Tommy Whitehead is the owner of TomCo Solutions, an LGBTBE-certified construction company in the Tampa, Florida area. TomCo Solutions is one of just 50 businesses around the U.S. with this certification. But he’s looking to create a more inclusive environment for other LGBTQ+ individuals in the construction industry through his new organization, the Pride Construction Coalition.

The organization’s website states, “Pride Construction Coalition, Inc is an organization formed to unite and empower LGBT Construction Professionals, fostering their networking and advocacy. We strive to promote economic growth while upholding the principles of diversity, equity, and inclusion. We will provide support to LGBTQ+ charities and other charitable organizations through social activities, fundraising, and volunteer work.”

Whitehead told Spectrum News 9, “There are a lot of barriers in this industry for LGBT individuals. We don’t want to be looked at differently and sometimes we have to stand up and say hey, we’re just professionals; we’re here to do our job.”

Zippia, an online career resource, estimates that only about 2 percent of all construction workers are members of the LGBTQ+ community. So, there’s not a huge amount of representation in the industry. And through construction businesses and projects must adhere to all anti-discrimination laws, initiatives and groups like Pride Construction Coalition can go a long way toward making historically marginalized groups feel more welcome.

This isn’t the first initiative aimed at improving LGBTQ+ representation in the building and construction industry. A few years ago, the Associated General Contractors of California partnered with the LGBTQ+ advocacy group BuildOUT California to promote inclusion.

Part of the goal of this partnership was to encourage more interest in the profession, especially among young people.

Peter Tateishi, AGC of California CEO said back in 2021, “If you are a minority or LGBTQ+ and you don’t feel that you are represented or welcome, then you’re not going to pursue [a career in construction], no matter how much money we tell them they can make.”
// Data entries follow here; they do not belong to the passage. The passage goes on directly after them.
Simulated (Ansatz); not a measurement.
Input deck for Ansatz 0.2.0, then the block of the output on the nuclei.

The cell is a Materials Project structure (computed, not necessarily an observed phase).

Business owners in many industries, including construction, tend to want to build teams simply based on talent and qualifications. But when certain groups don’t feel welcomed in an industry, whether that’s due to actual discrimination or just a general lack of representation, there may be a significantly smaller talent pool to draw from.

Groups and initiatives like the Pride Construction Coalition can go a long way toward improving representation for LGBTQ+ individuals in the industry. But other business owners can make smaller changes like creating a welcoming environment and providing opportunities for a diverse workforce, which can add up over time.